The Beatles Did You Know
So many stories about The Beatles have been told and heard. Who knows what's true and what's myth. Here's few I found most interesting:
- George Martin played keyboards on almost every Beatles’ album.
- There are more than 3,000 recorded versions of Paul McCartney’s ‘Yesterday’
- David Bowie’s mega-hit Fame was written by Paul McCartney and John Lennon.
- ‘From Me To You’ is the shortest Beatles single clocking in at one minute and 57 seconds.
- 20th August 1969 was the last time that all four Beatles recorded together, when they finished ‘I Want You (She’s So Heavy’).
- It was George Harrison’s dentist who introduced John to LSD after slipping it into the guitarists’ coffee during a night in April 1965.
- On the Help! album sleeve the semaphore letters that the four Beatles are spelling out with their arms does not say HELP, but NUJV. It turns out that the semaphore arm positions for „Help“ didn't look aesthetically pleasing to the photographer so he rearranged them to form a nonsense phrase.
- Among the food and drink mentioned in Beatles' songs are eggs, onion, cornflakes, honey, coffee, marshmallows, cherry, truffles, ginger, pineapple, honey, octopus, turkey, marmelade, cocoanut fudge, tangerine, strawberries, mustard and pies. But there are no 'scrambled eggs', as the melody for the famous melancholy string setting 'Yesterday' apparently just popped into Paul McCartney's head when he woke up one morning. Until he could find words for it, the McCartney walked around the house humming 'scrambled eggs...baby, I love scrambled eggs' so that he wouldn't forget the tune.
- In late November 1960, George was deported when it was discovered that, at 17, he was too young to be legally playing in nightclubs. Shortly thereafter, Paul and Pete were also deported after being arrested for nailing a condom to the club wall and setting it on fire.

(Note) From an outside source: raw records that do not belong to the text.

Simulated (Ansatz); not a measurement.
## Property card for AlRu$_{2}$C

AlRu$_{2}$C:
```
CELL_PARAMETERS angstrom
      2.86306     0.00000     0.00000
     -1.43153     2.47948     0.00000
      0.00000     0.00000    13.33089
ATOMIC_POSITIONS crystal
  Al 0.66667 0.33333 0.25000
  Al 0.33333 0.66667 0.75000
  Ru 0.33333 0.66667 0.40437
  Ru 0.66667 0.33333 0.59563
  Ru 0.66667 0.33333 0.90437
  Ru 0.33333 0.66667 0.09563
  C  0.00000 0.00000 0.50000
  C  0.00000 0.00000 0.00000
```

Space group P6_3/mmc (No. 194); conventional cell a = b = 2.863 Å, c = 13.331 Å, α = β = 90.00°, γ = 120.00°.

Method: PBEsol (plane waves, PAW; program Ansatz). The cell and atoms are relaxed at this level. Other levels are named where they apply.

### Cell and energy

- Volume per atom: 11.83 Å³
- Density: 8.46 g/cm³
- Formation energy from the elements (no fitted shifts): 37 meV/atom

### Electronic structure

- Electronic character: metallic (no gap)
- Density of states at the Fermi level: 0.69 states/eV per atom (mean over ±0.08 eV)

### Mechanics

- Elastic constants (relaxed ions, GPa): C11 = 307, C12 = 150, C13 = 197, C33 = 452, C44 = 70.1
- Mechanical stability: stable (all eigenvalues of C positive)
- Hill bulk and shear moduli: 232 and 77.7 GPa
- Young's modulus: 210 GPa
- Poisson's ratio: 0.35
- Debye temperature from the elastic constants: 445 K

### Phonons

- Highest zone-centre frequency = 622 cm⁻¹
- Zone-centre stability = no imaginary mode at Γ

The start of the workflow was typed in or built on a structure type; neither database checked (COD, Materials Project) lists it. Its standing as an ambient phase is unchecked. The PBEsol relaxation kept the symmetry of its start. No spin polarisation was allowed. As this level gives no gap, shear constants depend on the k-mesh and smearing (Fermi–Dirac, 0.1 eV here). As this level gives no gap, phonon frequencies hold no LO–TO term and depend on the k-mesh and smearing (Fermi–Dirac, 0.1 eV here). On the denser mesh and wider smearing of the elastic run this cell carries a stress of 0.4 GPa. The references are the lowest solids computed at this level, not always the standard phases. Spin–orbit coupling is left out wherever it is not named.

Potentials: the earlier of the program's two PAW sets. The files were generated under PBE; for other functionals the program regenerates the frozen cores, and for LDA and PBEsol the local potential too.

- Among the people who sing backing vocals on ‘All You Need Is Love’ are Mick Jagger, Keith Richards, Marianne Faithfull, Jane Asher, Mike McCartney, Pattie Harrison, Eric Clapton, Graham Nash, Keith Moon, Hunter Davies, and Gary Leeds of the Walker Brothers.
- The BBC banned ‘I Am the Walrus’ because of the reference to 'knickers' in the lyrics. In an interview with official Beatles biographer Hunter Davies, he revealed a desire to take the Beatles’ edginess in a new direction altogether: „Why can't you have people f***ing as well? It's going on everywhere in the world, all the time. So why can't you mention it? It's just a word, made up by people... It doesn't mean a thing, so why can't we use it in a song? We will eventually. We haven't started yet.“ The BBC also banned ‘Lucy in the Sky with Diamonds’, Fixing a Hole’ and ‘A Day in the Life’ because they decided they all referred to drugs.
- “Michelle” was inspired by Paul’s favorite technique for picking up girls at parties. McCartney once shared in an interview that he and Harrison, self-described “working-class boys,” often felt at odds at the boho-chic parties they went to as teens with Lennon (who was older and attending art college). To hold his own, McCartney developed a habit of dressing in black, sitting in a corner with his guitar, and singing in made-up French to see if he could draw over any of the Juliette Greco-type women. It never worked, but one day Lennon suggested that McCartney make “that French thing” into a song.
- Ringo's real name is Richard Starkeym called 'Ritchie' by his doting mother, was always known in the group's public performances, films and album covers as Ringo, but in recordings and studio takes, Paul can be heard calling out 'Ready, Richard?' before counting the band off. The drummer's first nickname, Rings, reportedly came from his habit of wearing large amounts of jewelry, particularly on his fingers. Later, while at a holiday cap, he changed it into 'Ringo' to sound more cowboy-ish.